|Publication number||US5690751 A|
|Application number||US 08/605,013|
|Publication date||25 Nov 1997|
|Filing date||29 Aug 1994|
|Priority date||30 Aug 1993|
|Also published as||DE4329178A1, DE4329178B4, WO1995006762A2, WO1995006762A3|
|Publication number||08605013, 605013, PCT/1994/2847, PCT/EP/1994/002847, PCT/EP/1994/02847, PCT/EP/94/002847, PCT/EP/94/02847, PCT/EP1994/002847, PCT/EP1994/02847, PCT/EP1994002847, PCT/EP199402847, PCT/EP94/002847, PCT/EP94/02847, PCT/EP94002847, PCT/EP9402847, US 5690751 A, US 5690751A, US-A-5690751, US5690751 A, US5690751A|
|Inventors||Peter Hosel, Wolfgang Muller, Hans-Norbert Adams, Werner Baggenstoss|
|Original Assignee||The Dow Chemical Company, Emo Oberflachentechnik Gmbh|
|Export Citation||BiBTeX, EndNote, RefMan|
|Patent Citations (18), Non-Patent Citations (6), Referenced by (24), Classifications (18), Legal Events (4)|
|External Links: USPTO, USPTO Assignment, Espacenet|
The present invention relates to the cleaning of one or more articles in the vapor phase of an organic solvent. This cleaning method is generally known as "vapor degreasing" and is often used for degreasing articles, such as metals, glass or plastic, etc.. In vapor degreasing processes the article to be cleaned is placed in a zone of solvent vapor. The surface of the article has a lower temperature than the solvent vapor. The vapor condenses on the article and subjects its surface to a solvent-flushing action as it flows downward. The liquid drops are collected and revaporized. Thus, the surface of the article is continually rinsed with distilled solvent until at least the surface of the article has the same temperature as the solvent vapor and condensation ceases. Very effective cleaning of the surface of the article is achieved. Typically halogenated solvents, such as perchloroethylene, trichloroethylene, 1,1,1 -trichloroethane or methylene chloride are used. However, for environmental reasons the use of halogenated solvents becomes less and less desirable in spite of their many good properties, such as excellent cleaning efficiency, non-flammability etc.. Much research is being spent on the replacement of chlorinated solvents by environmentally more friendly solvents. However, the utility of other solvents is limited because many halogen-free solvents have a flash point and, accordingly, are a substantial explosion and fire hazard.
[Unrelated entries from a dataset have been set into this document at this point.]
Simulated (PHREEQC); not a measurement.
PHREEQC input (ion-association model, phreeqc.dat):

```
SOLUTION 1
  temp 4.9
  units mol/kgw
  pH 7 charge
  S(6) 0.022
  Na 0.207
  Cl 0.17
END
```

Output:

Accordingly, one object of the present invention is to provide an efficient process for cleaning articles wherein halogen-free solvents can be used but wherein a substantial explosion hazard can be avoided. Another object of the present invention is to provide such a cleaning process wherein a substantial explosion hazard can be avoided by other means than expensive explosion proof installations or the use of inert gases.
It has been found that a substantial explosion hazard can be avoided when a vapor phase cleaning is conducted in an apparatus wherein an absolute pressure of 200 mbar or less is maintained.
EP-A-0,381,887 describes a process, wherein freon or trichloroethylene is used as a solvent. A decreased pressure is recommended in the cleaning tank, such that no solvent vapor is released from the cleaning tank. However, the use of halogenated solvents is undesirable for the above-mentioned reasons.
WO-A-93/08933 relates to a process wherein an object to be cleaned is placed in a chamber and the chamber is evacuated in order to remove air and other non-condensible gases, before a solvent is introduced to the chamber. The chamber is evacuated in order to prevent that solvent is mixed with air and has to be separated from air at a later stage. The vacuum pump is then shut off. When solvent is introduced into the chamber, the pressure in the chamber increases. Aldehydes, alcohols, amines, ketones and aromatic solvents are mentioned in addition to halogenated solvents. However, it is not indicated how to avoid an explosion hazard when such solvents are used.
Accordingly, one aspect of the present invention is a process for cleaning one or more articles in the vapor phase of an organic solvent, which process is characterized in that solvent vapor is fed into a cleaning chamber wherein an absolute pressure of 200 mbar or less is maintained and the cleaning is conducted at a temperature at or above the flash point of the organic solvent.
Another aspect of the present invention is an apparatus for conducting the process of the present invention which comprises a cleaning chamber, an evaporator and a vacuum pump.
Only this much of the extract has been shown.